Various Art Forms:

Muckers – July 16, 2023

Brain activity

Last time, I wrote about John Brunner’s prophetic vision of a society saturated with digital technology in The Shockwave Rider. Now, I want to address his even scarier vision of social crowding in Stand on Zanzibar. The title refers to the fact that, at the start of the novel, the Earth’s population could be accommodated by standing shoulder to shoulder on the African island of Zanzibar; at the end of the novel, those along the shoreline would be pushed into the water.

One of the background motifs of the novel is the phenomenon of random “muckers.” The term comes from the word “amok” and describes the state of mind of people who commit terrible massacres, not as agents of the state but as unpredictable acts of social violence. In the United States, these would be people shooting up schools or firing into crowds with rifles or pistols; in the rest of the world, they wade in with knives or swords and start hacking and slashing. The carnage continues until someone manages to put down the mucker.

The reason for this running amok is simple: these people have been pushed too far by social pressures, by the complexity of living in a technological world to which they are no longer attached, by the frustration of not getting their most basic needs met, and by growing anger and confusion.

Does this sound familiar?

It isn’t necessarily the guns in America that cause mass shootings—although it is easier to pick up a loaded weapon and pull the trigger than to unsheathe and swing a sword again and again. Still, the will that raises the sword against unaware human flesh or pulls the trigger to tear it apart is different from the mindset of a soldier defeating an enemy or defending his homeland. In either case, the mucker wielding the weapon is fighting demons that don’t exist within the people he or she is killing. And these are demons that, apparently, existed only in potential form fifty or more years ago when Brunner wrote his book.

I grew up on the East Coast: born in New Jersey, started grammar school on Long Island, then finished and went on to junior high in a suburb of Boston—genteel, urbanized places full of sheltered, middle-class kids. But my grandfather was judge in a small town in central Pennsylvania, and he was also a gun collector. My mother had been a member of her high-school rifle team and a crack shot. The judge taught my brother and me about firearms and gun etiquette by shooting a bee-bee gun in his basement target range. When I started high school myself, after my father was promoted and transferred to Western Pennsylvania, I entered a different world—different from suburban Boston and from anything that exists today.

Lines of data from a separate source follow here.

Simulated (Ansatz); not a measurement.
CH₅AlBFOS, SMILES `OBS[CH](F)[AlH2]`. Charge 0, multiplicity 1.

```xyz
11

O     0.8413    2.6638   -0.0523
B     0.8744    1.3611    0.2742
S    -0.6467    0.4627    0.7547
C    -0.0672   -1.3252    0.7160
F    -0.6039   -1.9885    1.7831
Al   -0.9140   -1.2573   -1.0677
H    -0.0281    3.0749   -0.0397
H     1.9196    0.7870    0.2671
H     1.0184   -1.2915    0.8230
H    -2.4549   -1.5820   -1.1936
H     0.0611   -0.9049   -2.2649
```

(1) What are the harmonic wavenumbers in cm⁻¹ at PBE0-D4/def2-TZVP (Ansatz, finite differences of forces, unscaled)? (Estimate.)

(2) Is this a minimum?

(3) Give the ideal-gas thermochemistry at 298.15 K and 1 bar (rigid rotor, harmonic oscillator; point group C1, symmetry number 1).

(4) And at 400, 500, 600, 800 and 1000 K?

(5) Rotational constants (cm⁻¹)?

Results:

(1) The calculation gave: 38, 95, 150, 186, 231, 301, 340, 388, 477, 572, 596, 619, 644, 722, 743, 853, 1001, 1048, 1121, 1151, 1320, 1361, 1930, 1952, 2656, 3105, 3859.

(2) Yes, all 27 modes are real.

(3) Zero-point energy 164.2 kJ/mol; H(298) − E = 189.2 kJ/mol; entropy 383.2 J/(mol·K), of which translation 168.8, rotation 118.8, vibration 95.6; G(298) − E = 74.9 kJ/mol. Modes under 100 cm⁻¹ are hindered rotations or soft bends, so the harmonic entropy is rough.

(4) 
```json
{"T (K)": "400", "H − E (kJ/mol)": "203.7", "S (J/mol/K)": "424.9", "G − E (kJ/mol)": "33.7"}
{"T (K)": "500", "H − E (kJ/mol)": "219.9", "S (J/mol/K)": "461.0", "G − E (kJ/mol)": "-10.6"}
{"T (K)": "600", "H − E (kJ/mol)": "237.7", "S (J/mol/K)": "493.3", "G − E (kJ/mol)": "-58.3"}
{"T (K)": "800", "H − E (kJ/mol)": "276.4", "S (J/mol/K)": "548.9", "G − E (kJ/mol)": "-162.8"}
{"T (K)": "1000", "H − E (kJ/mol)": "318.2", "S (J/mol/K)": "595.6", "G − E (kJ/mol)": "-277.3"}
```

On a Monday in October—if I remember correctly—I showed up at school, and all the other boys and half the girls were missing from class. When I asked about this, I learned they were out “getting their buck,” because it was the first day of deer season. And that afternoon they started drifting in. The boys would be driving their pickup trucks with rifles visible in the gun rack against the rear window—or they would bring their weapons into the school and stow them in their lockers. And yes, in the mid-’60s, the school still had a rifle team and a range in the basement under the administrative corridor.

These weren’t pellet guns, either, but the .30-06, scoped and accurate to about a quarter mile. This was the civilian version of the military’s M-1 Garand rifle, standard issue for riflemen in World War II. And most of the boys would also have had access to their father’s old service pistols or to souvenir pistols from the European or Pacific theaters in that war. It would have been so easy for any one of them to go up into the woods behind the football field and plink the entire scrimmage line during practice—and take out a couple of cheerleaders, too, before anyone could figure out what was going on.1

They didn’t, of course. They wouldn’t have, because everyone was trained in gun etiquette and took their weapon seriously.2 And they knew their fathers would have tanned their hides if they even joked about it. Besides, much as we were all teenagers, subject to the usual hormonal winds, tantrums, and moods of adolescents, none of us was so angry as to do such an unspeakable thing.

So, what has changed today? Maybe it’s access to weapons by teenagers in urbanized settings who were never taught a gun’s purpose for hunting or defense at need. Maybe it’s the social isolation of looking at screens all day rather than interacting with real, live people, the sort who have feelings and express them in person and in your face. Maybe it’s social crowding, being around too many people with too many demands, but still strangers because they, too, are looking at their screens. Maybe it’s because we’re slipping off the edges of Zanzibar. But I don’t think banning guns and ammunition is the answer. Then the angry people will just drive their cars into a crowd—or pick up a sword.

1. Of course, many of the kids in the suburban schools around Boston and New York would also have had access to souvenir pistols from the war. They didn’t shoot up their schools, either.

2. I remember our classmates ridiculing a young hunter who tried to shoot his deer with a “pumpkin ball,” a hollow lead slug fired from a shotgun. It makes a fist-sized hole on entry and blows out the carcass on exit, destroying the value of the meat. And it’s cruel and stupid. This was a sign of the boy’s bad attitude that encompassed both crazy and mean.